December 27, 2018 / 2:37 AM / 6 months ago

China's industrial profits suffer first drop in three years, piles pressure on economy

BEIJING (Reuters) - Earnings at China’s industrial firms in November dropped for the first time in nearly three years, as slackening external and domestic demand left businesses facing more strain in 2019 in a sign of rising risks to the world’s second-largest economy.

FILE PHOTO: An employee works at a carbon fibre production line inside a factory in Lianyungang, Jiangsu province, China October 27, 2018. REUTERS/Stringer

The gloomy data points to a further loss of economic momentum as a trade dispute with the United States piles pressure on China’s vast manufacturing sector and as firms, bracing for a tough year ahead, shelve their investment plans, executives say.

Industrial profits fell 1.8 percent in November from a year earlier to 594.8 billion yuan (68.2 billion pounds), the National Bureau of Statistics (NBS) said on its website on Thursday. It marked the first decline since December 2015.

The fall in profits largely reflected slowing growth in sales and producer prices as well as rising costs, He Ping of the statistics bureau said in a statement accompanying the data.

Economists expect earnings to continue to worsen next year, weighed down by smaller gains in industrial prices due to cooling demand, with some even warning of the risk of deflation.

“Soft economic indicators such as producer prices, industrial output and orders all point to further pressure on corporate profitability,” said Nie Wen, a Shanghai-based analyst at Hwabao Trust, adding that firms’ revenues have been hit by shrinking demand.

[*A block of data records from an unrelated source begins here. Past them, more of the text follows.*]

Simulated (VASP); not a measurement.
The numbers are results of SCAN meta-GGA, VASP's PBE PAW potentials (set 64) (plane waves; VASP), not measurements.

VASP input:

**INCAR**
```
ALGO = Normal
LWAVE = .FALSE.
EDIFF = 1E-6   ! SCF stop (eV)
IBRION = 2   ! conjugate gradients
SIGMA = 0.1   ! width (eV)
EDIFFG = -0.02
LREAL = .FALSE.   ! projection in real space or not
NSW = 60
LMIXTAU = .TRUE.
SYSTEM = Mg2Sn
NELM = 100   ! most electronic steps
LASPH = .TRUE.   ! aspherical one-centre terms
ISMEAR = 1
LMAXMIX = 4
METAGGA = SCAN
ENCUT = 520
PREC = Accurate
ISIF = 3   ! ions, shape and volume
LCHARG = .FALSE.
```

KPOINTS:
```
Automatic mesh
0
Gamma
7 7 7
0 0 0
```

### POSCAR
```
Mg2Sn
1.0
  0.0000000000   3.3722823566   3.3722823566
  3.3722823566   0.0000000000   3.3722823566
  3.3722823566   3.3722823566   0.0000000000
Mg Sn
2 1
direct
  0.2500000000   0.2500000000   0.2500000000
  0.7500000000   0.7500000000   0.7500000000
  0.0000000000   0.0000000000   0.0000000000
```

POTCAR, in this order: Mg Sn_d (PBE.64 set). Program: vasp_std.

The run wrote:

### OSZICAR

“Industrial profits next year might very well post a 5-10 percent decline on average.”

In November, China’s factory price growth slowed to the weakest pace in two years as domestic demand lost further momentum.

“Survival is paramount for us (next year) – we will be more cautious with our investments,” Jiang Ming, chairman of Henan-based Tianming Group that has businesses in healthcare, construction and finance, told Reuters.

“We also need to maintain better cashflows and save our ammunition to prepare for the tight, tough and difficult days ahead.”

China’s economy expanded at the slowest pace last quarter since the global financial crisis, hit by a years-long deleveraging campaign, cooling property market and a trade dispute with the United States, and is expected to cool further next year.

The growing pressure has prompted the government to roll out a range of measures to juice up demand. In a key annual economic conference held this month the country’s top leaders said they will ratchet up support for the economy in 2019 by cutting taxes and keeping liquidity ample, while promising to push forward trade negotiations with the United States.

At the beginning of this month, U.S. President Donald Trump and his Chinese counterpart Xi Jinping agreed to a 90-day truce delaying a planned U.S. tariff hike on Jan. 1 as they negotiate a trade deal.

Yet there is uncertainty whether the two sides can bridge their differences over a myriad of issues - including trade and intellectual property rights - to reach a durable pact.

MORE BAD NEWS IN 2019

Earnings growth at China’s industrial firms has been cooling since April this year as factory price gains slowed on the back growing strains in the global economy. The bitter trade war with the United States has also pressured overall output and demand in a blow to business investment plans.

For the first eleven months, profits at industrial firms rose 11.8 percent from the same period a year earlier to 6.1 trillion yuan, slowing from a 13.6 percent increase in January-October. In the same period, earnings growth at state-owned industrial enterprises also cooled.

Upstream sectors such as oil extraction, coal and metal mining still commanded the lion’s share of profit gains in the 11-month period but again their growth softened in November.

Profits for oil and natural gas extraction rose 333 percent in the first eleven months of the year, easing off from a 371 percent jump for January-October.

“The next drag on profits would likely come from upstream sectors where raw material prices have been sliding fast,” Hwabao Trust’s Nie said.

With the arrival of winter, industrial output has taken a hit as the government intensifies a crackdown on pollution to restrict production in smoke-belching factories.

China’s top steelmaking city Tangshan asked steel mills earlier this month to cut extra output during December 9 and 31, which is an additional reduction on top of that ordered during the winter heating season.

All of this pointed to more bad news for businesses next year.

“We expect the downtrend in industrial profit growth to extend into 2019 given weakening domestic demand, the continued credit downcycle and an escalation in the China-US trade conflict,” Nomura analysts said in a note to clients.